Third-Party Data Is Not the Holy Grail

Third-party data doesn’t have the insights operators need to build a brand on loyal, high-value customers. First-party data is the future, and Ocurate has the database to prove it. With in-depth behaviors and attitudes of 260 million Americans, our database helps brands predict and act on lifetime value. Here’s how we did it.

Tobias Konitzer

Third-Party Tracking Data Is Dead 

Third-party tracking data is dead. Long live first-party data. 

The recent years of big data have been built on tracking, either through online cookies or location data. Brands try to use information sourced by this tracking to make better business predictions, gain more customers, and build a strong, long-lasting customer base. 

There’s one snag: 

This is not the future of data. A bet that I am willing to take: In the next five years, firms that made their names on this tracking will disappear, partly due to regulatory shifts in favor of privacy. But the bigger issue is this: Most of the databases built on these traditional methods sacrifice breadth for depth, or vice versa.

Now it’s possible to develop databases that are broad in scope and deep in insight. We know because we’ve done it. It’s not a flashy technological breakthrough but the result of years of research, data science know-how, and some sophisticated tooling.

Here’s how we did it.

Given the background of PredictWise, the company I co-founded before Ocurate, the obvious place for us to start was voter rolls. Voter registration data is public administration data in the U.S. and makes for a logical base to any broad consumer database. 

Then we pulled in data sources like credit files for the sole purpose of building a sophisticated identity resolution tool that accounts for duplicates and differentiates individuals with the same name, or individuals that have two addresses because of a recent move. Ultimately, this led to our creation of a database of 260 million Americans with narrow demographics.

Many in the data industry hear this and say, “Oh, demographics like address and gender? That’s pretty useless.” In fact, it’s the opposite: Narrow demographics like these provided the perfect foundation for Ocurate to build behavioral and attitudinal data features that make up a highly insightful database of consumer data.

For example, residential demographic data allows us to see that a man named Marshall has moved from a one-bedroom home to a two-bedroom home. From that, we can deduce with very high accuracy that Marshall got married (I wrote an influential academic paper around using voter records to analyze underpinnings of marriages in the U.S., summary here). 

We turned this logic into a feature engineering tool, building many of these ground truth insights on top of the initial data. In addition, looking at the census block data, we can pull a lot of other data on Marshall, like his income. We can also look into his behaviors, like when and how he commutes.

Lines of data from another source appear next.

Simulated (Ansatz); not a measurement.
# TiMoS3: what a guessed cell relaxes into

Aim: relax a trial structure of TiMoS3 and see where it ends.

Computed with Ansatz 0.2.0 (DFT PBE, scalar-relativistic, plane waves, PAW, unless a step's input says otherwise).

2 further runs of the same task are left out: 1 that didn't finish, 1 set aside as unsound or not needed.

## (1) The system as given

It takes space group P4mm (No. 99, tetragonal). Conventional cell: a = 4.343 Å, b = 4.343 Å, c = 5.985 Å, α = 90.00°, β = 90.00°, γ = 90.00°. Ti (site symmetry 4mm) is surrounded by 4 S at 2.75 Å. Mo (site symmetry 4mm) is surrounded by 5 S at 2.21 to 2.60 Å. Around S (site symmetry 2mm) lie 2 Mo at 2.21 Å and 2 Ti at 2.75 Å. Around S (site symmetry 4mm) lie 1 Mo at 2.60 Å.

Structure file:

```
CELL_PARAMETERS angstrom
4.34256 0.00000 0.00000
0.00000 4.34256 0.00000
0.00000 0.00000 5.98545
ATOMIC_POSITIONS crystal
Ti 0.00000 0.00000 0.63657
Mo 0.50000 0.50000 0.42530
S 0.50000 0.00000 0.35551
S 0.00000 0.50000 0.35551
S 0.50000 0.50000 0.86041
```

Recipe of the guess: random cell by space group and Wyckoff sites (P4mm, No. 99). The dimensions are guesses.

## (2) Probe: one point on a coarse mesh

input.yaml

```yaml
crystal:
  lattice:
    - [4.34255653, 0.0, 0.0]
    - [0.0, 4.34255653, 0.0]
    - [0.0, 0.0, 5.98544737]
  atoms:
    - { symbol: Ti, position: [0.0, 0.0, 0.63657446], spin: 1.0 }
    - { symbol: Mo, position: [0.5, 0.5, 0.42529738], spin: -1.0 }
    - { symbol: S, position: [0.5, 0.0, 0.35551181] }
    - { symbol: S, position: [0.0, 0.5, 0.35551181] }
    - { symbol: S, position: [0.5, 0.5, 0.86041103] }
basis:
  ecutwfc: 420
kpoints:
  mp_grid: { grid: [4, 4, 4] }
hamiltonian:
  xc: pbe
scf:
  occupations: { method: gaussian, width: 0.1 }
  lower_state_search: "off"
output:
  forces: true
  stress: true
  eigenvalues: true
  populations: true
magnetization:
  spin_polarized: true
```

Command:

Insights like commuting behaviors come from public census data like the American Community Survey (ACS). The ACS provides insights into local socioeconomic situations and local behaviors. Our entire model is built around public administration data and first-party data. 

We collect first-party data directly from individuals themselves. We received survey data from 300,000 individuals who agreed to let us monitor their media consumption on their cellphones and other behaviors. They also shared with us their foundational attitudes about the world. 

This first-party information, which we gain through explicit individual consent, is extraordinarily rare in the data world, and also extraordinarily valuable. To be clear, it's entirely different from a notorious firm which harvested Facebook information from unknowing users. 

Working from other accurate deductions and behavioral data, we have built a machine learning model that extrapolates rich, precise insights on 260 million Americans — insights that constantly update to our cloud database so that our insights are always grounded in current truth. The power of this database was validated in the 2020 Election (seen here).

All this data taken together, in conjunction with customer data on product usage and purchases, allows us to predict with high certainty the lifetime value (LTV) of an individual customer at numerous brands, even at the lead level where such customer data is sparse.